# Dataset description
\iffalse
data from MicroSS (data static)
metric (number) log (number) business log (from time to time)
There are two folders named MicroSS and Company in the downloaded file.
data static for other data from our companions: metric
metric (number)
\fi
GAIA contains the data from MicroSS (in MicroSS.zip ) and metrics from companions (in Companion Data.zip ). Statistically, the data from MicroSS contains {} metrics, {} log items and detailed trace data continuously collected for weeks. In this scenario, we also simulate the anomalies that may happen in real systems and provide the record for all anomaly injections for fair evaluation of root cause analysis algorithms. This is achieved by controlling the users' behaviors and mimicking the wrong manipulations to the systems.
The data files are listed below.
File name | Relevant repository | Download |
---|---|---|
MicroSS.zip | metric | trace |
Companion Data.zip | metric | log |
MicroSS.zip
MicroSS.zip contains all data in different types, selected from the business simulation system MicroSS . It comes from a scenario of logging-in with QR Code. The description of this scenario is also included in MicroSS.zip.
>> metric
In "metric" folder, each file contains the metrics of a single node, reformulated from the raw data collected by Metricbeat. The data includes fields as follows.
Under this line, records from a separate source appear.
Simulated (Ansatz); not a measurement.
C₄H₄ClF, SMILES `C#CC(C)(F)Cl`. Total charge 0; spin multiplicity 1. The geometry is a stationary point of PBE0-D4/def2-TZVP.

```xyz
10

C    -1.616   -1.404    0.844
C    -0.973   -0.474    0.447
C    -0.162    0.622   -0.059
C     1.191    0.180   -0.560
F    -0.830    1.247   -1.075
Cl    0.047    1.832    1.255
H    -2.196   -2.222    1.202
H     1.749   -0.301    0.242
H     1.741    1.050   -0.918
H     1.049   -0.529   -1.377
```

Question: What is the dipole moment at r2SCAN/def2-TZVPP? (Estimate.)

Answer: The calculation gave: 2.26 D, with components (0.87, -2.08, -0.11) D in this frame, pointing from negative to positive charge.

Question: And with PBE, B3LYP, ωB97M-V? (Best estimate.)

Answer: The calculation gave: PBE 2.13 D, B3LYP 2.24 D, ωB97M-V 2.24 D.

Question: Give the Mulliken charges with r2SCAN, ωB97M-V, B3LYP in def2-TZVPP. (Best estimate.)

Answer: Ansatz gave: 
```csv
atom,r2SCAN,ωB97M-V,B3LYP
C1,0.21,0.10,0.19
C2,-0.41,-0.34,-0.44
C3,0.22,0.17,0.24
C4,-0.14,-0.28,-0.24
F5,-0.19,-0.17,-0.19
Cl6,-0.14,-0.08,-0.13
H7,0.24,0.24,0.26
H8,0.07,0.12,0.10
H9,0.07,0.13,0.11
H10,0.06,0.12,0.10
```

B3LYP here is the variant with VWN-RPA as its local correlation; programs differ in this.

timestamp | host_ip | service_name | metric | value |
---|---|---|---|---|
2021-07-01 18:00:12 | 10.1.1.115 | redisservice2 | docker_network_inbound_bytes | 34201179 |
timestamp: string of time record with the form YYYY-MM-DD hh:mm:ss
host_ip: the IP of the host running the service named service_name
service_name: name of service or host
metric: name of metric
value: value of metric at the timestamp
>> trace
In "trace" folder, each file contains the trace record, reformulated from the raw data collected by OpenTracing. The data includes fields as follows.
timestamp | host_ip | service_name | trace_id | span_id | parent_id | start_time | end_time | url | status_code | message |
---|---|---|---|---|---|---|---|---|---|---|
2021-07-01 10:54:23 | 10.1.1.117 | dbservice1 | c124e30fb40651dc | 58ac80ceea500f66 | 8b3e4a4003c5119c | 2021-07-01 10:54:22.632751 | 2021-07-01 10:54:23.151922 | http://10.1.1.117:9388/db_login_methods?uuid=a3036736-da17-11eb-9811-0242ac110003&user_id=ToeLCkHR (opens new window) | 200 | request call function 1 dbservice1.db_login_methods |
timestamp: string of time record with the form YYYY-MM-DD hh:mm:ss
host_ip: the IP of the host running the service named service_name
service_name: name of service or host
trace_id: UUID of the business trace
span_id: UUID of the node in current trace
parent_id: UUID of the parent node in current trace
start_time:the time this call is created
end_time: the time this call is closed
url: the RPC url
status_code: 200 for normal, and others for anomalies.
message: the out-band message for this call
>> business
In "business" folder, each file contains the business log of a node, reformulated from the raw data. The data includes fields as follows.
datetime | service | message |
---|---|---|
2021-07-01 00:00:00 | dbservice2 | 2021-07-01 14:11:54,950 |
datetime: string of time record with the form YYYY-MM-DD hh:mm:ss
service: the relevant node ID
message: extra information in this log.
>> run
In "run" folder, we provide system log and anomaly injection records. The data includes fields as follows, with the same meaning to files in "business" folder.
datetime | service | message |
---|---|---|
2021-07-01 | dbservice1 | 2021-07-01 22:33:05,033 |
Companion Data.zip
Companion Data.zip contains metric and log data provided by the companions of Cloudwise. All the data in Companion Data.zip has achieved strict hyposensitization to protect users and companies' privacy.
>> metric
In "metric" folder, each file records a single time series. Notice that all metrics here are labeled, so that metric anomaly detection can be tackled with fair evaluation. The data includes fields as follows.
timestamp | value | label |
---|---|---|
1546272000000 | 168899765 | 0 |
1546272300000 | 168900938.6 | 0 |
1546272600000 | 168902112.2 | 0 |
1546272900000 | 168896334 | 0 |
1546273200000 | 168880129 | 0 |
1546273500000 | 168863924 | 0 |
timestamp: the time of data collection.
value: metric value at the time.
label: anomaly label. 0 for normal, and 1 for anomaly.
>> log
In "log" folder, each file contains a log dataset, mainly for named entity recognition (NER) task. There are currently six data sets available: apache, hadoop, hdfs, kafka, spark, openstack. The data set is labeled with nine entities, which are date, time, message level (LVL), path, function name (FUNC), class name (CLS), HOST, IP, URL.
A log in datasets is first segmented according to spaces and some special punctuation marks. Then they are labeled in so-called IOB2 format. Each token in a log is labeled with either ‘O’ (other), ‘B-XXXX’ (beginning token for entity of type ‘XXXX’), ‘I-XXXX’ (inside token for entity type ‘XXXX’).